Yasin (Migration)
[2022] AATA 1524
•28 February 2022
Yasin (Migration) [2022] AATA 1524 (28 February 2022)
DECISION RECORD
DIVISION:Migration & Refugee Division
APPLICANTS: Mr Mohammed Talha Yasin
Mrs Sofrana Fazilad Nisha
Miss Nyla Amaya Yasin
Master Mohammed Tanzeem YasinREPRESENTATIVE: Mrs Pratibha Sharma (MARN: 0965020)
CASE NUMBER: 1832275
HOME AFFAIRS REFERENCE(S): BCC2016/3885118
MEMBER:Terrence Baxter
DATE:28 February 2022
PLACE OF DECISION: Brisbane
DECISION:The Tribunal affirms the decision not to grant the applicants Regional Employer Nomination (Permanent) (Class RN) visas.
Statement made on 28 February 2022 at 10:50am
CATCHWORDS
MIGRATION – Regional Employer Nomination (Permanent) (Class RN) – Subclass 187 Regional Sponsored Migration Scheme – Direct Entry stream – Office Manager – no approved nomination – not the subject of an approved nomination – fourth named applicant is an Australian citizen – Ministerial intervention requested – decision under review affirmedLEGISLATION
Australian Citizenship Act 2007, s 12
Migration Act 1958, ss 65, 351, 363
Migration Regulations 1994, rr 1.13, 5.19, Schedule 2, cls 187.233, 187.311Any references appearing in square brackets indicate that information has been omitted from this decision pursuant to section 378 of the Migration Act 1958 and replaced with generic information.
STATEMENT OF DECISION AND REASONS
APPLICATION FOR REVIEW
This is an application for review of a decision made by a delegate of the Minister for Home Affairs to refuse to grant the applicants Regional Employer Nomination (Permanent) (Class RN) visas under s 65 of the Migration Act 1958 (Cth) (the Act).
The applicants applied for the visas on 18 November 2016. At the time of application, Class RN contained one subclass: Subclass 187 (Regional Sponsored Migration Scheme).
The criteria for a Subclass 187 visa are set out in Part 187 of Schedule 2 to the Migration Regulations 1994 (Cth) (the Regulations). The primary criteria must be satisfied by at least one applicant. Other members of the family unit, if any, who are applicants for the visa need satisfy only the secondary criteria. Applicants seeking to satisfy the primary criteria must meet the ‘Common criteria’, as well as the criteria of one of two alternative visa streams: the Temporary Residence Transition stream, or the Direct Entry stream.
In the present case, the first named applicant (the applicant) is seeking the visa in the Direct Entry stream, to work in the nominated position of Office Manager for Yasin Group Pty Ltd (the nominator).

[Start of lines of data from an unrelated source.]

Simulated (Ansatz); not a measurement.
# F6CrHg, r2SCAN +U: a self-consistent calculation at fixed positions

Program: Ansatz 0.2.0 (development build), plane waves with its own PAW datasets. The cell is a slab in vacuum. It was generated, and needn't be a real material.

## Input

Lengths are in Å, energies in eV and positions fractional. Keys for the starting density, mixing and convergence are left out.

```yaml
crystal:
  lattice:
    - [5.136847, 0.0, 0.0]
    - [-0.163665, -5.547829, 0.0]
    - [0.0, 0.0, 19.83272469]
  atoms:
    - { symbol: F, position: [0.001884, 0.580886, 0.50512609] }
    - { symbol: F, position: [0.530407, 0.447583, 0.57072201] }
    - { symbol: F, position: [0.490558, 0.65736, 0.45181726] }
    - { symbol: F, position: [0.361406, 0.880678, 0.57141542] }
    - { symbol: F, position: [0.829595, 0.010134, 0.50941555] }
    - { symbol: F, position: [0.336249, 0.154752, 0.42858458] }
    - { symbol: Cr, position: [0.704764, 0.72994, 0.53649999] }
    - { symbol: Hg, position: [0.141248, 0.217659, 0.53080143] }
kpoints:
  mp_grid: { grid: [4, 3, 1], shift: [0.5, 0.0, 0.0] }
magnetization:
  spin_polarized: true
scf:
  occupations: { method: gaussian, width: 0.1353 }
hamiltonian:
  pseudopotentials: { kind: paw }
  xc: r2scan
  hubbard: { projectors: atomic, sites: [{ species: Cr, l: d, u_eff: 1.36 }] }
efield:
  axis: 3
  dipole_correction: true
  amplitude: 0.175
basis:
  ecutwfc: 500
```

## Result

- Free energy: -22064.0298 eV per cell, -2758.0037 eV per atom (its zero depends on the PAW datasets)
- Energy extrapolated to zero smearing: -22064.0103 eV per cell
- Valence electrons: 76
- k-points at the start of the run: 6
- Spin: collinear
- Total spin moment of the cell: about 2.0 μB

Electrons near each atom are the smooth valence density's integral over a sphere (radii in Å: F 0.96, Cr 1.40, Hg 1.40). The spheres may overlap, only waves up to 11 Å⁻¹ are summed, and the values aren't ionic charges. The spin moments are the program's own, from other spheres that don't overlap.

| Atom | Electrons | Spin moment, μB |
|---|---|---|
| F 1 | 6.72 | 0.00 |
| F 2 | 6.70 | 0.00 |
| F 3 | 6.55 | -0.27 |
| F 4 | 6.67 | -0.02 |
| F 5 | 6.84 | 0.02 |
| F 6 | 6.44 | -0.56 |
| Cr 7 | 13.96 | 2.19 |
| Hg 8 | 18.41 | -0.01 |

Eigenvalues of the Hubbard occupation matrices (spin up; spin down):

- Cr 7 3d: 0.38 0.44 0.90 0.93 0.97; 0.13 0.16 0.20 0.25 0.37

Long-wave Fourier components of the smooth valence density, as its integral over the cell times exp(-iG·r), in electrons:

The delegate refused to grant the visas on 15 October 2018 because the applicant did not meet cl 187.233(3) of Schedule 2 to the Regulations which required him to be the subject of an approved nomination. The delegate found that the nomination lodged by the nominator was refused on 14 September 2018 and that accordingly the applicant did not satisfy cl 187.233(3) and did not meet cl 187.233 as a whole.
The delegate also found that the second named, third named and fourth named applicants could not be granted Subclass 187 visas, as they did not meet the secondary visa criterion (cl 187.311) requiring each of them to be a member of the family unit of a person who met the primary visa criteria and holds a Subclass 187 visa.
The applicants lodged an application for review of the delegate’s decision with the Tribunal on 2 November 2018.
The applicant appeared before the Tribunal by video conference on 23 November 2021 to give evidence and present arguments. The hearing was a joint hearing with the application for review of a decision to refuse the nomination application of the nominator.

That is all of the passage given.